Miss Julie review – Strindberg spiked with the politics of empire

Miss Julie is standing on top of the kitchen table. Played by Sophie Robinson, she is recalling a dream in which, confined in a Japanese internment camp, she looked out at Stanley Bay below. The only way was down.

Standing in her shadow at floor level is her servant John, his dark uniform in heavy contrast to her pale cotton blouse and skirt. Played by Leo Wan, he is also remembering a dream, but his took him upwards to the top of a bamboo tree. He may be Julie’s social inferior, but his ambitions run high.

Their direction of travel – she spiralling tragically downwards, he striving desperately upwards – sum up August Strindberg’s 1888 play. Where would the power lie, asks the Swedish playwright, if a wealthy woman chose to seduce an employee? What conflict would arise between her sense of entitlement and his alpha-male assertiveness? The play gives privilege and servitude an erotic charge.

Playwright Amy Ng takes the idea further by relocating the play to the Hong Kong of 1948, where Julie’s class privilege is amplified by her colonial advantage. Like Yael Farber who added the legacy of South African apartheid to her celebrated Mies Julie Ng spikes her version with the politics of empire.

A sexual relationship between Julie and John would violate social norms of not only class but also race. The history of imperial exploitation adds an extra charge, while the to-and-fro struggle between Julie and John finds a parallel in the postwar vulnerability of the British in Hong Kong.

Unlike Jennifer Leong’s stoical servant Christine, who dutifully observes the Chinese new year back to back with Ash Wednesday, Julie and John are conflicted by the opposing cultural demands.
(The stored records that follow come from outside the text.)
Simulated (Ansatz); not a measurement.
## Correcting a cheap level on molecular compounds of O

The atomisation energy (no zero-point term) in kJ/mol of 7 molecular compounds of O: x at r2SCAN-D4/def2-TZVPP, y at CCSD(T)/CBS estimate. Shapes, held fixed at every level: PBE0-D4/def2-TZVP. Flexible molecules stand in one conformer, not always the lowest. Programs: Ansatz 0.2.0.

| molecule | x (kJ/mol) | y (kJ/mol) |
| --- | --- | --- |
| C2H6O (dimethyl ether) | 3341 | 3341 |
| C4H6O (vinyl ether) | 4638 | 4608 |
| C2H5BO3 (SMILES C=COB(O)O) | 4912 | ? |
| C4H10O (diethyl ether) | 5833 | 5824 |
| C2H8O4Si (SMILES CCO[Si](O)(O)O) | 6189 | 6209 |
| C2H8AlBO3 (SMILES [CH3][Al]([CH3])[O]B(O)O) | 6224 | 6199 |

In Dadiow Lin’s production, streamed live by Chester’s Storyhouse, their lust and aggression is embodied in the lion dance they perform in front of the lanterns and bamboo of Adam Wiltshire’s sepia set. The scene hints at primal energies that the production tends to underplay. Robinson and Wan wrestle for status, but yield power too readily. Fighting shy of emotional extremes, they build little sense of danger. It makes for a production that’s lower on tragedy than it is on political insight.